Wednesday, May 15, 2013

THE DEMISE OF PAROLE IN CALIFORNIA

How times have changed. When I was a California parole agent we had a dichotomy among the agents between the social worker types and the law enforcement types. The chief of paroles, Milton Burdman, had an MSW (Master of Science in Social Work) and, accordingly, he believed the primary function of parole was to serve the needs of parolees.

I was fortunate to have worked under two district supervisors – Lou Carney in Santa Ana and Fred Galloway in Riverside – who also believed in meeting the needs of parolees, but only secondary to meeting the needs of society for the public to be protected from criminals.

That conflicted the MSWs in those offices. In the Riverside office we even had one agent who, during a home visit, came across one of his parolees suffering from a gunshot wound. He had been shot by a liquor store owner during an attempted robbery. Instead of arresting the parolee or calling the cops, the agent drove the parolee down to Tijuana to be treated by a doctor there. Now that was really meeting the needs of his client.

After seeing what has been happening to parole in California, I’m beginning to think that parole will not be missed and its demise will be mourned only by the agents who lose their jobs.

Here is Paco’s take on the rise and fall of California’s parole empire:

PREDICTIONS OF PAROLE’S DEATH PREMATURE … PRESCIENT NONTHELESS
By Jeff ‘Paco’ Doyle

PACOVILLA Corrections blog
May 14, 2013

While all but the most hopeful optimist saw the handwriting on the wall over a decade ago, it is still a shock to witness the demise of state parole. Inevitable as it is, hope and denial spring eternal–Reality is a bitch.

Now that they are rolling up the rugs at a parole office near you, it is appropriate to take a hard look at the laws, regulations and assumptions underlying the Rise and Fall of the Parole Empire.

Prior to July 1, 1977, when the Determinate Sentencing Law was enacted, parole meant an offender went before the parole authority and, if released early, was supervised in the community for the balance of the term. Thereafter, Penal Code 3000 was the law. Traditional parole applied only to lifers–All other released inmates, regardless of time served, were subject to up to 4 years of post-incarceration community supervision, aka “parole.”

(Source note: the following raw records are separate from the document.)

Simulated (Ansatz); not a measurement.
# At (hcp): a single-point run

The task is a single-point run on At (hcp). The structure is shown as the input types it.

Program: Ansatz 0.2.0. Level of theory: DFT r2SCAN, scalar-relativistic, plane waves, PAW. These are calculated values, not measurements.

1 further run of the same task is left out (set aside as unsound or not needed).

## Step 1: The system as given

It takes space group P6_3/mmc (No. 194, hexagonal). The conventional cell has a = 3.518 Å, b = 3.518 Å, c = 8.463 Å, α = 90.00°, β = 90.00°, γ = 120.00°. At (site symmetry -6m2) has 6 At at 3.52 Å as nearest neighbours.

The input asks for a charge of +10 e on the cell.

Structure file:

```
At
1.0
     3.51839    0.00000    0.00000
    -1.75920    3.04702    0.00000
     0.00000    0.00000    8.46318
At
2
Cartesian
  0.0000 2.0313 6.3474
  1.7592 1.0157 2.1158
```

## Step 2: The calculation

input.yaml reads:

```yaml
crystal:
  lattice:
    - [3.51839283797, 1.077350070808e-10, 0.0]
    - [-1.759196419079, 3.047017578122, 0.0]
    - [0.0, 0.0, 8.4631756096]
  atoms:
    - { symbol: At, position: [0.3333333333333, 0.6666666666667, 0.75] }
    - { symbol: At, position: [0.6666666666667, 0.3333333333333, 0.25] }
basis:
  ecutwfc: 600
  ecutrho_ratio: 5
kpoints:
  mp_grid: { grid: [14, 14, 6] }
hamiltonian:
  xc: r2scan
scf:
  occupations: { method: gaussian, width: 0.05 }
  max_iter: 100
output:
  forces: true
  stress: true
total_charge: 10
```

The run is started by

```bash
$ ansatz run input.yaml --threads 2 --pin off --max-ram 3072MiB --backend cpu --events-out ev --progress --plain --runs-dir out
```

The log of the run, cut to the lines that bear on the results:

The “parole tail” went into production, being pinned to every can exiting every can in the state.

So it was, in addition to the nearly impossible, absolutely thankless job of keeping tabs on high risk criminals, the “Parole and Community Services Division” was charged with managing a lot of offenders who weren't so much a threat to public safety as much as they were nuisances and chronic ne'er-do-wells. Were this not so, the minimum supervision (MS) classification would never have existed–Isn't minimum supervision itself an argument for discharge?

Which isn't to say most of the parolees, including MS cases, didn't violate parole–They did so with frequency. However, by and large, their criminality was of the non-violent variety. As a result, a huge parole bureaucracy was created to classify, supervise and monitor a mixed parole population: Those who needed supervision for public safety and those who needed supervision because PC 3000 said they did.

Invariably, bureaucracy becomes an end unto itself and the mission loses in the process. Managing and balancing caseloads, tracking violations, case reviews and all manner of paperwork became more important than risk assessment and field supervison. In the end, agents were encouraged to supervise by appointment, recommend discharge as a matter of course and, above all, make certain the Record of Supervision (ROS) had check marks in the correct boxes each month. It didn't matter how well an offender was supervised or how well the agent knew the case–It only mattered that the ROS had the right boxes checked to “meet spec.”

Does it come as any surprise that an agency so driven would have Phillip Garrido blow up in its face?

Parole was doomed to fail. It just never occurred to anyone it would do so with such enthusiasm and zeal. To the extent a parole function continues to be vested in the State, it will be limited to people who really need supervision…as it should have been from the start.